The adjusting units 16 to 18′ may also be controlled based on the amount of ink discharged from the discharging head 2 to the printing medium P. When the ink discharge amount is small, the adjusting unit may be controlled to increase the circulation rate of inside air. When the ink discharge amount is large, the adjusting unit may be controlled to decrease the circulation rate of inside air. Thus, when the ink discharge amount is small, the power consumption can be reduced. When the ink discharge amount is large, the drying efficiency can be improved by decreasing the humidity of circulating hot air. The ink discharge amount may be a discharge amount per unit area or a discharge amount per unit time.

Embodiment(s) of the present disclosure can also be realized by a computer of a system or apparatus that reads out and executes computer executable instructions (e.g., one or more programs) recorded on a storage medium (which may also be referred to more fully as a ‘non-transitory computer-readable storage medium’) to perform the functions of one or more of the above-described embodiment(s) and/or that includes one or more circuits (e.g., application specific integrated circuit (ASIC)) for performing the functions of one or more of the above-described embodiment(s), and by a method performed by the computer of the system or apparatus by, for example, reading out and executing the computer executable instructions from the storage medium to perform the functions of one or more of the above-described embodiment(s) and/or controlling the one or more circuits to perform the functions of one or more of the above-described embodiment(s). The computer may comprise one or more processors (e.g., central processing unit (CPU), micro processing unit (MPU)) and may include a network of separate computers or separate processors to read out and execute the computer executable instructions. The computer executable instructions may be provided to the computer, for example, from a network or the storage medium. The storage medium may include, for example, one or more of a hard disk, a random-access memory (RAM), a read only memory (ROM), a storage of distributed computing systems, an optical disk (such as a compact disc (CD), digital versatile disc (DVD), or Blu-ray Disc (BD)™), a flash memory device, a memory card, and the like.

While the present disclosure has been described with reference to exemplary embodiments, it is to be understood that the disclosure is not limited to the disclosed exemplary embodiments. The scope of the following claims is to be accorded the broadest interpretation so as to encompass all such modifications and equivalent structures and functions.

This application claims the benefit of Japanese Patent Application No. 2023-039882, filed Mar. 14, 2023, which is hereby incorporated by reference herein in its entirety.

Claims

1. A drying device comprising:

a conveying unit configured to convey a medium to which liquid is discharged from a discharging head;

a hot air blowing unit including a blowing unit configured to blow air, and a heating unit configured to heat air blown from the blowing unit;

a passage forming unit configured to form, between the hot air blowing unit and a region on a conveyance path of the conveying unit, a circulation path through which air blown from the hot air blowing unit is to be circulated; and

an adjusting unit configured to adjust an amount of air outside the circulation path that is supplied to the blowing unit,

wherein the circulation path includes an introduction portion configured to introduce air outside the circulation path, and an exhaust portion configured to exhaust air inside the circulation path, and

wherein the adjusting unit includes a movable member configured to change an opening amount of the exhaust portion.
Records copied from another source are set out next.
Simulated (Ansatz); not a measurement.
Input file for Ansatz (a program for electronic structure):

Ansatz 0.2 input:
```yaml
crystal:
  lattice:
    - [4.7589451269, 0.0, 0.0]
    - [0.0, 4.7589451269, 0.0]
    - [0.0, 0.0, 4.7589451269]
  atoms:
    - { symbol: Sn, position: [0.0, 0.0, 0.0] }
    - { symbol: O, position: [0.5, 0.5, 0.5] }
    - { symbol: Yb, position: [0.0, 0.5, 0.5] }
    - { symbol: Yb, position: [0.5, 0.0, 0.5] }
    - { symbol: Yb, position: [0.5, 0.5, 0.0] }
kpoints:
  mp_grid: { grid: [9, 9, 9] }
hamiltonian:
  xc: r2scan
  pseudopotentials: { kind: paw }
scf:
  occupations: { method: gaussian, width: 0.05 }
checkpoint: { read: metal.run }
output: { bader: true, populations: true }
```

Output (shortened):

2. The drying device according to claim 1, wherein the adjusting unit is configured to adjust at least one of an introduction amount of outside air to the circulation path and an exhaust amount of inside air of the circulation path to outside the circulation path.

3. The drying device according to claim 1, wherein the adjusting unit is configured to adjust an exhaust amount at the exhaust portion.

4. The drying device according to claim 1, wherein the movable member is configured to be displaced by pivoting or linear motion.

5. The drying device according to claim 1, further comprising a holding unit configured to hold a position of the movable member.

6. The drying device according to claim 1, further comprising:

a control unit configured to control the hot air blowing unit; and

a position detection sensor configured to detect a position of the movable member,

wherein the control unit controls the hot air blowing unit based on a detection result of the position detection sensor.

7. The drying device according to claim 1, wherein the adjusting unit further includes an external blowing unit configured to blow air toward the introduction portion.

8. The drying device according to claim 1, wherein the adjusting unit further includes:

an external blowing unit configured to blow air toward the introduction portion through a region where the discharging head discharges the liquid to the medium; and

an external heating unit configured to heat air blown from the external blowing unit at a position on a side of the external blowing unit with respect to the region where the discharging head discharges the liquid to the medium.

9. The drying device according to claim 1, further comprising a control unit configured to control the adjusting unit based on a set temperature of air blown to the medium.

10. The drying device according to claim 1, further comprising:

a control unit configured to control the adjusting unit; and

a temperature sensor configured to detect a temperature of air inside the circulation path,

wherein the control unit controls the adjusting unit based on a detection result of the temperature sensor.

11. The drying device according to claim 1, further comprising:

a control unit configured to control the adjusting unit; and

a temperature sensor configured to detect a temperature of air outside the circulation path,

wherein the control unit controls the adjusting unit based on a detection result of the temperature sensor.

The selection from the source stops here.